The stadium or venue can be cost efficient and still give you a pro experience .
Really? Let’s look at the reality in Halifax to start.
1- The city has set aside 20 million dollars
2- The Federal Government has agreed to make PRIMO Real Estate available in Dartmouth, 300 meters from one bridge, 3km from the other bridge and 3km from the bus terminal!
3- The Province has requested a business plan, they’ve been waiting for two years while the prospective owner is going around collecting deposits, bugging land developers and organizing a game in another province. Yet providing ZERO details about financing, tenants ANYTHING! Going on two years or is it three and the prospective owners chosen by the league have yet to show the mayor or Premier, their financing or business plan and have in fact pushed the can down the road multiple times cancelling meetings, the last time punting into summer 2019 when he knows city council is in summer recess (so he punted into fall 2019).
Quebec City is a no go. Mayor said is on record stating he would offer NO SUPPORT to a CFL team, if the CFL wants to build a stadium they are to do it on their own, with their own money, their own people! Tell me how do you accomplish that in a hostile environment? There is a reason the NHL wants nothing to do with these people.

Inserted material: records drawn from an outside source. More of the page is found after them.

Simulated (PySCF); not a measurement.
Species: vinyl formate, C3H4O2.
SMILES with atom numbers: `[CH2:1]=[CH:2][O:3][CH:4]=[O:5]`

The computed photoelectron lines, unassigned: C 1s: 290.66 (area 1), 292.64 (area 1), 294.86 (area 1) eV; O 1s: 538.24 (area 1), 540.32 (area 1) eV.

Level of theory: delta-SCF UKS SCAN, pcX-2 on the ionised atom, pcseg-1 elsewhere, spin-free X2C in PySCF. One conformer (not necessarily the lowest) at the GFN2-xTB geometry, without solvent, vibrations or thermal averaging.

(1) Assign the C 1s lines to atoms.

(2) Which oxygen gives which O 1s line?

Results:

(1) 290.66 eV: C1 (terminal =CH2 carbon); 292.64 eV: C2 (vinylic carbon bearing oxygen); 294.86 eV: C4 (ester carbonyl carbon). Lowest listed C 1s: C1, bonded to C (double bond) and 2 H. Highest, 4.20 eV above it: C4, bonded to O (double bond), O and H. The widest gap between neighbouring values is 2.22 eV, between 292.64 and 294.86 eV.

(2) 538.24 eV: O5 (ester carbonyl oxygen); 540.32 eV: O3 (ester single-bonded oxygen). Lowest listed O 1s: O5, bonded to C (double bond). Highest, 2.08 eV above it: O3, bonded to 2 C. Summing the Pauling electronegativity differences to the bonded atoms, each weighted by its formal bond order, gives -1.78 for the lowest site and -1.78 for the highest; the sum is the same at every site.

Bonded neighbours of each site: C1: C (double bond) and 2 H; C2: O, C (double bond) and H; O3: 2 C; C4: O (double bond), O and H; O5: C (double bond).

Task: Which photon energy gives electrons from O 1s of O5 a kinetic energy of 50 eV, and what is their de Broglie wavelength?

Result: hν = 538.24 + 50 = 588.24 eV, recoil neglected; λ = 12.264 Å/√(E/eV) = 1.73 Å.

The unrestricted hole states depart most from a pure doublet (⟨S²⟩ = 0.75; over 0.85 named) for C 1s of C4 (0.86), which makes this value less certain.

Montreal: While not perfect and challenging from an ancillary revenue perspective. The 25 000 seat stadium with luxury boxes and VIP seating sections is in the heart of downtown, overlooking cityscape at a ridiculously low rent of 1.1 million dollars a season. 3 University teams, 20 CEGEP teams and an existing fanbase. The team was operated for 22 years by a NY Billionaire as a tax shelter.
My recommendation to CFL fans, don’t gang up on the football fans of this team, it isn’t their fault the handover from father to son did not go well, it isn’t their fault the product was a tax shelter. It would be a huge mistake and will land you an 8 team CFL for a decade or more.
If anything, if you haven’t caught a game there, you may want to while your team is playing in Montreal this summer to do so, VIP seats are available for the first time for non season ticket owners at a discount, It may be your last opportunity to experience one of the best live Pro football experience in North America.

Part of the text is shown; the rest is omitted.